First of all - friendships if your'e not intentional with them can unintentionally create expectations for the friendships in your life. I'm not sure if that is the way for everyone, but I've come to realize that if I'm not careful I can expect something out of friendships that may not be something that a particular person can give. Every person is unique and has different giftings and it's not fair for me to have the same expectations for everyone. (Not that I have been, but something I have come to be more mindful.)
For example, clearly I process things by talking through them whether that be through writing or verbally. Some days I'm better at this than others ie. I'm better at communicating I'm doing this at work, but need to be better about only talking with individuals who can/are willing to listen. I am growing though and am becoming more able to recognize when my venting/processing is too much. That being said, I am me and that is a huge part of me that doesn't necessarily need to be changed. It also doesn't mean that all the people in my life need to be able to hear venting/processing. Moderation is key and is something I am working on!
Now to talk about "The Last Word" and times in my life! My life journey so far has been interesting. There are probably many people who expect a different life story than mine with where I am now. 13 years ago, I certainly know I had different thoughts in how my life would go! Different doesn't mean wrong, it just means something you hadn't thought about. I have things that I feel are still to come that I thought would have already happened. I believe they will, but clearly hadn't happened in my timing!
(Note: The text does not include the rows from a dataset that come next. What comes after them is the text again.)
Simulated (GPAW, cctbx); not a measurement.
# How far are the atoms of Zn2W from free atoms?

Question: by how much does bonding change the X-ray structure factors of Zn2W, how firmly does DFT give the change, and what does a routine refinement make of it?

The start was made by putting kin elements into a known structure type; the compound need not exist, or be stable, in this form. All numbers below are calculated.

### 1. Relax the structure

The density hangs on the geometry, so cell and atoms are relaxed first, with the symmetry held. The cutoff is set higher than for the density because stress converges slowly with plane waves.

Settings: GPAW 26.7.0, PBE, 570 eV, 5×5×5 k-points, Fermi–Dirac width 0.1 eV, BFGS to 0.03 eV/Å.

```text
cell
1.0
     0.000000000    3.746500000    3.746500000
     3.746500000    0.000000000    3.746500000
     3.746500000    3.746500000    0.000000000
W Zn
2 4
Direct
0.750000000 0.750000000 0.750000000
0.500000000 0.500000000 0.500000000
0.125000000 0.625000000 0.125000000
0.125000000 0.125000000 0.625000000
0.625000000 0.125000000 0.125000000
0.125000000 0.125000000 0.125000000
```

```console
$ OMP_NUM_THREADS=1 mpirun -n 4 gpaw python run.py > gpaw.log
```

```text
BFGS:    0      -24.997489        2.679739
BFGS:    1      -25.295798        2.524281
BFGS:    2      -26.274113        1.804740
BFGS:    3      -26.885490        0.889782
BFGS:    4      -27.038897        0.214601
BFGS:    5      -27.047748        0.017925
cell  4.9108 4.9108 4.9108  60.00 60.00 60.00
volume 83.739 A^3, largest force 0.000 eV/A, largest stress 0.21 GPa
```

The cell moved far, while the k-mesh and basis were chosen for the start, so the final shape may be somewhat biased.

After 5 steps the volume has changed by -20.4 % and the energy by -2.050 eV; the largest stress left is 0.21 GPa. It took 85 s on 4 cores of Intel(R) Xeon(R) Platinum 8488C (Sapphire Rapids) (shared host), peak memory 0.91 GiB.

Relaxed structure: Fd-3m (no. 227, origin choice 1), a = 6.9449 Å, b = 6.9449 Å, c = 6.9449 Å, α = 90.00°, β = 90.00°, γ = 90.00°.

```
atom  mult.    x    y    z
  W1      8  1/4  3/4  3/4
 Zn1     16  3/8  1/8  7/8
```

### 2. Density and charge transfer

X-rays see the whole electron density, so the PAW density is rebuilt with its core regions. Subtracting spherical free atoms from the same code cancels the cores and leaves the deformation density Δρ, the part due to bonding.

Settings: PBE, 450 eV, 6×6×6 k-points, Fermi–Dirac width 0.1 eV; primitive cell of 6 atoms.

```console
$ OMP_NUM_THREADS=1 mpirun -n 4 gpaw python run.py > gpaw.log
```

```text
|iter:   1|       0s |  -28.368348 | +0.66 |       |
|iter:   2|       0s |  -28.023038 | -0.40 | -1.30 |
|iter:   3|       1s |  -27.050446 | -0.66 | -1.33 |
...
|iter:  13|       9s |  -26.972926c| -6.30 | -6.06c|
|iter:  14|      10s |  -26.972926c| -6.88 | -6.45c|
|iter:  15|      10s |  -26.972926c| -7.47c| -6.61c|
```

I have things that I believe have been placed inside me that haven't happened yet. The service today was about Joseph and how he had been given dreams that didn't make sense to those he told. It took over 10 years where Joseph went through a lot of not fun things like prison, but he still had faith in God even in the midst of them. One phrase that really struck me is this "The dream is still alive as long as you are, because the dream is not in the pit - the dream is in you".
It does not matter my life's journey the last 13 years or so. It doesn't matter what I expect my next 13 years to look like. What matters is that I am faithful and trust in Him as I continue in this journey called life until the time that His last word for me comes to pass. I cannot guarantee how frequently I'll post, but I'll certainly try to continue to share my journey!